My experiences suggest that Applied Mechanics has had two quite different meanings. First, it has served as a name for a kind of profession having rather narrow and fixed limits. Viscoelastic fluids do not belong in Fluid Mechanics, you know. As a young man, I found this kind of attitude too stodgy for me, and I still do. Second, we encounter numerous applications of mechanics to real problems. If the profession is too reluctant to provide expert help with these, it does not deserve the name; it is in fact a private club. In easy times, the profession might survive, but the last several years have not been so easy, and territory has been lost to other professions. Call the predators vultures, if you will, but ask whether a vulture prefers to attack healthy, vigorous prey.

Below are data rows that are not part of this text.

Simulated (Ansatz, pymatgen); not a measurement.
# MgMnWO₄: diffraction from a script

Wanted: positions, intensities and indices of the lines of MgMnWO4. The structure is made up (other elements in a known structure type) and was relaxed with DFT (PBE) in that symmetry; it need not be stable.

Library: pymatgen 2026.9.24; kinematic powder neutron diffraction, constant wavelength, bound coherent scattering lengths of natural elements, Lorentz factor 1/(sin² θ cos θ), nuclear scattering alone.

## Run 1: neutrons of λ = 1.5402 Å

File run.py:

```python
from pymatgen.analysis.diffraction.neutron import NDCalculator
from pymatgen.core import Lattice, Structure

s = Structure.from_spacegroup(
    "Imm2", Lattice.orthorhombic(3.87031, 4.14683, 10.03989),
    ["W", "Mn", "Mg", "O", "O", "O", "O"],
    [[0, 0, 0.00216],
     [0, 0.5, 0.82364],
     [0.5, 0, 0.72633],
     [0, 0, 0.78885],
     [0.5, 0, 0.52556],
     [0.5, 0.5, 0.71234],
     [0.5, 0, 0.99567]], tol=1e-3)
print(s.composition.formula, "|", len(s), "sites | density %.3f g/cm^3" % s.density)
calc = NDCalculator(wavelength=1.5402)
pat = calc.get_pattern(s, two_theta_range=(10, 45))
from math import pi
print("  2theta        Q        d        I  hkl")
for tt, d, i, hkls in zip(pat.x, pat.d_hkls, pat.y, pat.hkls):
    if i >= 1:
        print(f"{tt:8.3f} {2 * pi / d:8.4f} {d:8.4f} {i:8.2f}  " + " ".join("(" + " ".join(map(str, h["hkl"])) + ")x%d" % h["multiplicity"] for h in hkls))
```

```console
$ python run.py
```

In Mechanics, the scene is changing in other ways, at least partly because of economic pressures. Some see the whole subject shifting, to become much more concerned with immediate applications. I think that it may become both more and less applied at the same time, which is what I would prefer. As the mathematician or other pure scientist shifts, he may come in on the least applied end, and I see this happening. My experience in liquid crystal research, as well as polymer mechanics indicates that more real progress is made when people with diverse backgrounds mingle, stimulated by mutual interest in some problem. Nearest neighbors tend to think alike, to get stuck in a rut which might now be comfortable, but is headed into quicksand. As a group, we in Mechanics seem to have a reputation for being intolerant of those who do not see eye-to-eye with us. He who is stung by this will be glad to see us disappear into the mire. Perhaps it is wishful thinking, but I believe that we are changing for the better, on the whole.
I see more professionals venturing outside the stockade, finding the experience rewarding, and making contributions, in area quite different from those which I have mentioned. We still need to do more to help the best minds tackle the best problems. Fields start to move because someone gets a novel idea or technique, and others see ramifications which appear to be attractive. It is my own view that our own interests are best served by doing whatever we can to promote the best research. I do not know what can be done to create more of the spark plugs, but we can be alert for ways to help those which are firing. It is quite feasible to assess the talents of some bright young man, helping them to find the right plugs. It requires that we have some contact with them, and I would be happier if there were more such contacts. Like some of you, I have been thinking about and experimenting with ways to improve these situations. Perhaps, this is the time, but not the place, to assess the value of the efforts.
There comes a time when a speaker enthusiasm for talk must give way to concern for the listener's weary bottoms. Thank you for listening to my ramblings.